Tech Availability: Flash Back to a Better Time
It’s New Year’s Eve. John, the DBA at Acme Bank, is reveling with his friends, counting down the arrival of the new year. Just when the clock strikes midnight and the crowd roars, his pager goes off. At the bank’s data center, during the end-of-the-year bookkeeping process in the interest accumulation batch run, something has gone wrong and all the interest calculations are incorrect. The good news is that the development team has identified the bug and developed an emergency fix, but the fix can’t undo the damage already done. The operations manager asks John if he can somehow turn back the hands of time and place the database back to its state before the batch process started, which was around 11:00 p.m.
Does that sound familiar to you DBAs? What are John’s options?
Prior to Oracle Database 10g, John could have done a point-in-time recovery to reinstate the database to the desired point. Unfortunately, the bank’s regular daily backup starts around that time, meaning he would have to apply almost 24 hours’ worth of archived logs to the restored database.
Another option available in Oracle9i Database is to use the flashback query feature to reconstruct the table rows as of 11:00 p.m. and create a different set of tables manually. This approach, although possible, becomes impractical if the number of tables is high.
Fortunately, John’s current database is Oracle Database 10g, so he has more options.
If you have worked with databases long enough chances are you have screwed up a massive amount of data by accident. I myself have done it on two seperate occasions.
I once updated every address in Japan to ‘Good,’ no matter if they are valid or not. Unfortunately this was at a time when I was using SQL Server, and I didn’t know all that much about SQL, just enough to get in trouble. Luckily, I had exported a file of all Japanese addresses before I updated them, so it wasn’t that big a deal.
The second time I messed up was when tasked with updating all accounts with null passwords to a random password. I created a Cursor that did all the work for me, but I neglected to do two things correctly: Firstly I didn’t make my variable in the cursor large enough to hold the entire generated password, actually I made it just one character for some reason. Secondly I forgot to include a WHERE clause, so my flawed cursor updated every record to have a password of ‘A.’

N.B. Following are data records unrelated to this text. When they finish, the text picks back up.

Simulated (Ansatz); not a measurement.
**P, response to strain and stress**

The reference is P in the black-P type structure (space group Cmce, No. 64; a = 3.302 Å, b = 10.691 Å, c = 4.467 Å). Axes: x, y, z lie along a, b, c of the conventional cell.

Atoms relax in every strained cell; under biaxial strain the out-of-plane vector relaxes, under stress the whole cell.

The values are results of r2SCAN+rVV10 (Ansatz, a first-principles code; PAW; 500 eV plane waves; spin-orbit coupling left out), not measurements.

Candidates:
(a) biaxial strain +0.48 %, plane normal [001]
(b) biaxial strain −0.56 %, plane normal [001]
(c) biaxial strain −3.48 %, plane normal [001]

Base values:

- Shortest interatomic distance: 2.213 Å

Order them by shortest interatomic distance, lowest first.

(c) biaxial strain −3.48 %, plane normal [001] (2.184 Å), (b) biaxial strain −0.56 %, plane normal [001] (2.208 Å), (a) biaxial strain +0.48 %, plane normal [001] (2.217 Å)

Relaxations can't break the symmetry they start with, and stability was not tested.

Not good. I have since learned to use the TRANSACTION statement so that I can rollback my changes (SQL Server ships with AUTO-COMMIT set on as the default, something which Oracle does not).
Anyway, I am excited about this Flashback query feature, and I think it is very cool. At the moment we are stuck using Oracle 8i, but one of my goals of this year at work is to update our database to 9i and use all of these whiz bang new features.